Test 1 for the course

CS 5351/CS 4365, Fall 2010

Name: ___________________________________________________________

1. What is the main problem of interval computations? Why is this problem useful in practice?

2-3. Given the following number of people in each age bracket: [0, 50]: 1, [60, 80]: 2, [80, 90]: 1, compute the range of possible values of the variance.

4-7. We want to estimate the range of a function (1 - x) * (2 + x) on the interval [0,3]. Do the following:

- find the exact range by using calculus;
- estimate the range by applying naive (straightforward) interval computations to the original interval;
- use bisection and apply naive interval computations to both sub-intervals;
- use bisection and check monotonicity of the function on each of the sub-intervals, applying naive interval computations only if the function is not monotonic.

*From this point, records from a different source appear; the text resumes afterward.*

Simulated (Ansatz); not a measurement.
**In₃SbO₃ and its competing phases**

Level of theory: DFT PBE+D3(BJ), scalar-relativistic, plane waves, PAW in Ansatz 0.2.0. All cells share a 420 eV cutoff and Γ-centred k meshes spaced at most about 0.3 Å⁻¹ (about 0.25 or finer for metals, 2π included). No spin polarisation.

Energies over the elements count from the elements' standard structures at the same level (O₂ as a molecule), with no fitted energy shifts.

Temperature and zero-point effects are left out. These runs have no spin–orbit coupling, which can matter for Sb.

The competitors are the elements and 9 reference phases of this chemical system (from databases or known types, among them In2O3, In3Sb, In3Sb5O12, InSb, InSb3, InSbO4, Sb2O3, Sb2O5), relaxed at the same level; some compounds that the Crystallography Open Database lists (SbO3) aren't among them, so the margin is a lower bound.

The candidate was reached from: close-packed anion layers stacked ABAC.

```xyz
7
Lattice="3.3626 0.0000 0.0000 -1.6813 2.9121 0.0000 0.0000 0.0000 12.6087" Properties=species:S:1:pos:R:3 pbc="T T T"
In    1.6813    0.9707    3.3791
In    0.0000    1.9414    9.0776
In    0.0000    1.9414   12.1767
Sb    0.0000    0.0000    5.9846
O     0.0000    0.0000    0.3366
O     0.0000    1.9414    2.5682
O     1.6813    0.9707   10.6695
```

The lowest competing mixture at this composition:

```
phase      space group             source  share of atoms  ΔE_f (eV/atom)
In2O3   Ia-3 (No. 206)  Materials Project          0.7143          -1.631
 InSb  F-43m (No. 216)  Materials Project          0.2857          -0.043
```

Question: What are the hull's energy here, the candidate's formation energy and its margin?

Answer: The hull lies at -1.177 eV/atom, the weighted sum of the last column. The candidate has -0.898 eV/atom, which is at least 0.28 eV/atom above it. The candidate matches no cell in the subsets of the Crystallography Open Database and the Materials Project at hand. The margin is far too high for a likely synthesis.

8-9. Give two numerical examples when an optimizing compiler helps improve the
interval estimate, and a numerical example when an optimizing compiler makes
the excess width worse. *Hint:* what are the Single Use Expressions
(SUE), and how are they related to interval computations?

10. Use calculus to find the range of a function
f(x_{1}, x_{2}) = (x_{1})^{2} -
x_{1} * x_{2} +(1/2) * (x_{2})^{2}
- x_{2} when x_{1} is in the interval [-1, 1], and
x_{2} is in the interval [-2, 2]. *For extra credit:*
use naive interval computations to estimate this range.